I remember once attending a packed wee (that means ‘little’ for those non-Scots) church to hear a preacher. I was at the back and could not see him, so I created a stack of Bible’s to stand on, that I might better see the preacher and hear the Word. I remember being told off for engaging in such ‘disrespectful’ activity. I complied, more out of embarrassment than anything else, but over the years I have reflected on what was happening here and the message that was given to me as a young Christian. They are many of course. But what was my reproofer saying about the Bible? Was it simply that I should respect it, and the church’s property? Or was it more? I’ve often wondered if the reaction would have been the same had I stood on a stack of hymnbooks. I’m afraid that in some places this may be even considered the ‘greater sin’. I know that standing on the word enabled me to hear the Word more clearly.

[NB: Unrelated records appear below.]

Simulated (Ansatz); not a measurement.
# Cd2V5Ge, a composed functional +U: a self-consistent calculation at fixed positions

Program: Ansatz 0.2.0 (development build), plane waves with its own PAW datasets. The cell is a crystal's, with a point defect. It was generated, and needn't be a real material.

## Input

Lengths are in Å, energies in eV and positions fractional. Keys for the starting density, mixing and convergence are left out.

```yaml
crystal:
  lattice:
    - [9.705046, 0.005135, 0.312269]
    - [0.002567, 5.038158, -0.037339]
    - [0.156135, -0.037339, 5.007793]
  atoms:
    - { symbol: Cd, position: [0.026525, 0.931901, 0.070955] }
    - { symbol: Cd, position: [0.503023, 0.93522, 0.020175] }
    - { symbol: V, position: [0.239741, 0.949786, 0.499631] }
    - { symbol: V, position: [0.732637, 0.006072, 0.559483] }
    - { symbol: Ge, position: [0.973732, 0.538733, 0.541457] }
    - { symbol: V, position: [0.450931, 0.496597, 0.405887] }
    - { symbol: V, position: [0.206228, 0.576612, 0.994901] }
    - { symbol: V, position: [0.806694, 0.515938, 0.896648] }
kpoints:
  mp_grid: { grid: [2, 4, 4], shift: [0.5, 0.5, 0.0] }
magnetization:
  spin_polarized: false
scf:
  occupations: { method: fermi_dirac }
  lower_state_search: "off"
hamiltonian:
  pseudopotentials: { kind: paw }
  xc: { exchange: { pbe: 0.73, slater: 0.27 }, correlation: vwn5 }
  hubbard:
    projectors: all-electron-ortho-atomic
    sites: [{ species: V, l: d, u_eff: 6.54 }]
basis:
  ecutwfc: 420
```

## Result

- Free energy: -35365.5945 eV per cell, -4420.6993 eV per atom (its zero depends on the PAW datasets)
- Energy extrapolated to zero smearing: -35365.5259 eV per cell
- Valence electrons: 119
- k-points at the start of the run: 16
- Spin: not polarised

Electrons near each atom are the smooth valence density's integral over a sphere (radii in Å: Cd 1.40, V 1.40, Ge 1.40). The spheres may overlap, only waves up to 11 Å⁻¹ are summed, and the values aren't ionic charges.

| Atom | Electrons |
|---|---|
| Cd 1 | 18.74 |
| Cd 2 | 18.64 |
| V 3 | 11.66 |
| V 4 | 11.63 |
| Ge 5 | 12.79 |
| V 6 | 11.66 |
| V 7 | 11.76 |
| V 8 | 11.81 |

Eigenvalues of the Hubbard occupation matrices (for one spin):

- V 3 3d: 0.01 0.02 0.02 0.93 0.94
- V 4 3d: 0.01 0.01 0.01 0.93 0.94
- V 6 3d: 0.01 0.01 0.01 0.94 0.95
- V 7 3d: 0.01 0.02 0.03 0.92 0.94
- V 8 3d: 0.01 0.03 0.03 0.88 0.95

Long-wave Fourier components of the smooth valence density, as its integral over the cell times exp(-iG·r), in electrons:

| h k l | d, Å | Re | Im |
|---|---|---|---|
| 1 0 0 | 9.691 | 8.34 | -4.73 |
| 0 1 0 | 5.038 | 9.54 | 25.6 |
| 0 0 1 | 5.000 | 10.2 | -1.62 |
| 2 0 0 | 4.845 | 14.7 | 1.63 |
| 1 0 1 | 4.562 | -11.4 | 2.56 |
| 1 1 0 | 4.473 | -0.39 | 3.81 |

Finally, I love the Scriptures… all of them. I was converted reading the Scriptures. Sometimes I feel that I am reconverted when I read them. In them is where I discover their God-breathed nature and so their profit for teaching, for reproof, for correction, and for training in righteousness, that people may be competent, equipped for every good work.’ And for that I thank the Lord for the Scriptures. I have devoted my life to their study. With the psalmist, I say ‘Oh how I love your law! It is my meditation all the day and night’ (119:97). I love the Scriptures for in them is where I find life, where I hear the word of Christ in such a way that I cannot argue back. In this sense, they are final. Although more than happy to be convinced otherwise, why this requires, or even demands, a belief in inerrancy remains a mystery to me. Luther once said, ‘Christ is the Master; the Scriptures are only the servant. The true way to test all the Books is to see whether they work the will of Christ or not. No Book which does not preach Christ can be apostolic, though Peter or Paul were its author. And no Book which does preach Christ can fail to be apostolic though Judas, Ananias, Pilate or Herod were its author’ and that ‘The Bible is the cradle wherein Christ is laid.’ Not bad for a guy who (wrongly) called James an ‘epistle of straw!’ (NB. For those who wish to throw stones, or cans of fruit, may they please be well polished and, if fruit, I like peaches.)